LU decomposing a square matrix matlab gauss elimination
I'm trying to create a program that takes a square (n-by-n) matrix as input, and if it is invertible, will LU decompose the matrix using Gaussian Elimination.
Here is my problem: in class we learned that it is better to change rows so that your pivot is always the largest number (in absolute value) in its column. For example, if the matrix was A = [1,2;3,4] then switching rows it is [3,4;1,2] and then we can proceed with the Gaussian elimination.

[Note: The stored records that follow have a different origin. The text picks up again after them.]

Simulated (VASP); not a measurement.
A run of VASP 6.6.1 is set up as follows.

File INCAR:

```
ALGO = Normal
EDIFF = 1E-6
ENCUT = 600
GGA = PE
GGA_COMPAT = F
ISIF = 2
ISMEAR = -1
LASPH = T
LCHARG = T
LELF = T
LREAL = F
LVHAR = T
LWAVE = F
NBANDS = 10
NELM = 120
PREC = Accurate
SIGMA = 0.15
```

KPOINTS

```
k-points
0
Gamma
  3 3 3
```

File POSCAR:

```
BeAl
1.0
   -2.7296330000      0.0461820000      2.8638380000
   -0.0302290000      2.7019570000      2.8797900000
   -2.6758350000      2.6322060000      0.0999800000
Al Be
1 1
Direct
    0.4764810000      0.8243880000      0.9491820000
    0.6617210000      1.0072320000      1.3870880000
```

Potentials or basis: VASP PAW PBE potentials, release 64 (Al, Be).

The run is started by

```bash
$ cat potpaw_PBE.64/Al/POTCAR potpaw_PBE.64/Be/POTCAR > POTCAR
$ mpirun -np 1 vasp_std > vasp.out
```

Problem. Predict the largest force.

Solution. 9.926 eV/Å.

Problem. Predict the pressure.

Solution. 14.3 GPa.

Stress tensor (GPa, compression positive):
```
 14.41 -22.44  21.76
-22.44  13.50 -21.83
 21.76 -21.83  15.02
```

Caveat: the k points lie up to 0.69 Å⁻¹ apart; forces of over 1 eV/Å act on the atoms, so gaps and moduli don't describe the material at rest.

My code works properly for matrices that don't require row changes, but for ones that do, it does not. This is my code:
function newgauss(A)
[rows,columns]=size(A);
P=eye(rows,columns); %P is permutation matrix
if(det(A)==0) %% determinante is 0 means no single solution
disp('No solutions or infinite number of solutions')
return;
end
U=A;
L=eye(rows,columns);
pivot=1;
while(pivot<rows)
max=abs(U(pivot,pivot));
maxi=0;%%find maximum abs value in column pivot
for i=pivot+1:rows
if(abs(U(i,pivot))>max)
max=abs(U(i,pivot));
maxi=i;
end
end %%if needed then switch
if(maxi~=0)
temp=U(pivot,:);
U(pivot,:)=U(maxi,:);
U(maxi,:)=temp;
temp=P(pivot,:);
P(pivot,:)=P(maxi,:);
P(maxi,:)=temp;
end %%Grade the column pivot using gauss elimination
for i=pivot+1:rows
num=U(i,pivot)/U(pivot,pivot);
U(i,:)=U(i,:)-num*U(pivot,:);
L(i,pivot)=num;
end
pivot=pivot+1;
end
disp('PA is:');
disp(P*A);
disp('LU is:');
disp(L*U);
end
Clarification: since we are switching rows, we are looking to decompose P (permutation matrix) times A, and not the original A that we had as input.
Explanation of the code:
- First I check if the matrix is invertible, if it isn't, stop. If it is, pivot is (1,1)
- I find the largest number in column 1, and switch rows
- Grade column 1 using Gaussian elimination, turning all but the spot (1,1) to zero
- Pivot is now (2,2), find largest number in column 2... Rinse, repeat
Answer
Your code seems to work fine from what I can tell, at least for the basic examples A=[1,2;3,4] or A=[3,4;1,2]. Change your function definition to:
function [L,U,P] = newgauss(A)
so you can output your calculated values (much better than using disp, but this shows the correct results too). Then you'll see that P*A = L*U. Maybe you were expecting L*U to equal A directly? You can also confirm that you are correct via Matlab's lu function:
[L,U,P] = lu(A);
L*U
P*A
Permutation matrices are orthogonal matrices, so P−1 = PT. If you want to get back A in your code, you can do:
P'*L*U
Similarly, using Matlab's lu with the permutation matrix output, you can do:
[L,U,P] = lu(A);
P'*L*U
(You should also use error or warning rather than how you're using disp in checking the determinant, but they probably don't teach that.)